Back in September, a 42 minute video rant was released in which the Islamic State (IS) mentioned that “this will be your last crusade, we will invade you, and God willing we will destroy the cross, conquer Rome and take your women.”
Without in any way forgetting the many people who have atrociously died at their hands, around these parts this fairly forgettable boilerplate barbarians-at-the-gate proclamation would likely have run its “15 megabytes of fame” course if it hadn’t been for one word in there… Rome.
Now, let us put aside for a second that any reference to “Rome” in the oral-tradition of Islam explicitly refers to the Eastern Roman Empire, capital Constantinople (now Istanbul), obviously long-gone.

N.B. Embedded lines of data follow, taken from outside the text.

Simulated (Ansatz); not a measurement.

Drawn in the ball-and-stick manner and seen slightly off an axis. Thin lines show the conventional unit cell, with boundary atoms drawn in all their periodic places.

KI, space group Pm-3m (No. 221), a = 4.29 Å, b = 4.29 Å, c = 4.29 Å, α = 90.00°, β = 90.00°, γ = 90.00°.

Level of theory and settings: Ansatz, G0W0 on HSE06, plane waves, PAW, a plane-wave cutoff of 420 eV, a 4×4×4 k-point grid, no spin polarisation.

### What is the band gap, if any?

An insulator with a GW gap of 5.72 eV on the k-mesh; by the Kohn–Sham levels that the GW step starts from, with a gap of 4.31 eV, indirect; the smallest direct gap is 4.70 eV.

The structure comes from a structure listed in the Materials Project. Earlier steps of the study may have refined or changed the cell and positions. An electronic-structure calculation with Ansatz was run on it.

Also, put aside that nowadays, at least in the minds of these Middle Eastern End-of-Days millenarians, Rome interchangeably means Christianity, the West, the infidels, America, and/or its allies.
Despite all this, or perhaps due to this (in some contorted circular logic), there is no doubt in anyone’s mind that the IS militants would be more than happy to very concretely follow through with their “symbolic” threat on the actual tufo, travertine, and cobblestone Rome itself.
And in fact, many Romans took this threat at face value. Except they responded in a very Roman way.
How? Well, Romans pride themselves on letting nothing surprise them. The idea is that they’ve been through 3000 years of history and so have seen it all. When confronted with something new for example, the standard “excitable” reaction (say 10% of the time), will be a lukewarm “Anvedi.” This is roughly equivalent to disinterested “Huh.. look at that.” On the unflappable spectrum, this sits a sliver short of “who gives a s#%t.” The rest of the time, Romans will crack a crude joke.
Which is exactly what happened in September in reaction to the IS threat. Of course this being the era of the interwebs echo chamber, this caught on to the point that the Washington Post wrote an article a few days ago about the Romans’ “reactions.”
Trouble is, the Roman cracks that WaPo published were the milk toast versions, either due to editorial censure or because they didn’t look at the original reactions from back in September.
We would like to set the record straight, and list some of the original ones. For anthropological reasons, of course. (Disclaimer: while these comments might put smiles on our faces, let’s keep in mind all those who are suffering and have suffered at the hands of the IS.)
– Se ce fanno no squillo buttamo la pasta. (If they give us a jingle as they get close, we’ll put the pasta to boil.)
– Se arrivate verso le 5 del pomeriggio, nun fate er raccordo, rimanete imbotijati! (If you get here at 5 pm, don’t take the GRA ring road, you’ll get stuck in traffic!)
– Scegliete un giorno che non c’è lo sciopero… (Choose a day with no strike.)
– Appena scoprono chi governa in Italia ci chiedono scusa e ci aiutano (As soon as they see our politicians, they’ll say sorry and give us a hand.)
– Saranno soprattutto disarmati dalla coglionaggine del nostro sindaco (They’ll be disarmed by the idiocy of our mayor.)
– Alla prima cartella di Equitalia sti stronzi tornano a casa loro!!!! (At the first Tax Collectors letter, these assholes will run home.)
– Se te porti via mi moglie la croce c’è l’hai tu a vita. (If you take my wife, you will have a cross to bear for life.)
– Vogliono la mia donna? Sia chiaro quello che se pija, dopo nun se riporta! (They want my woman? Let’s be very clear though, no returns!)
– Oh, mi socera ve la incarto (Hey, I’ll gift wrap my mother-in-law for you.)
– Finalmente se tromba (Finally, I’m gonna get some around here.)
– iihh… ma pure quelle de na certa?? (Oooh… us elderly girls too!??)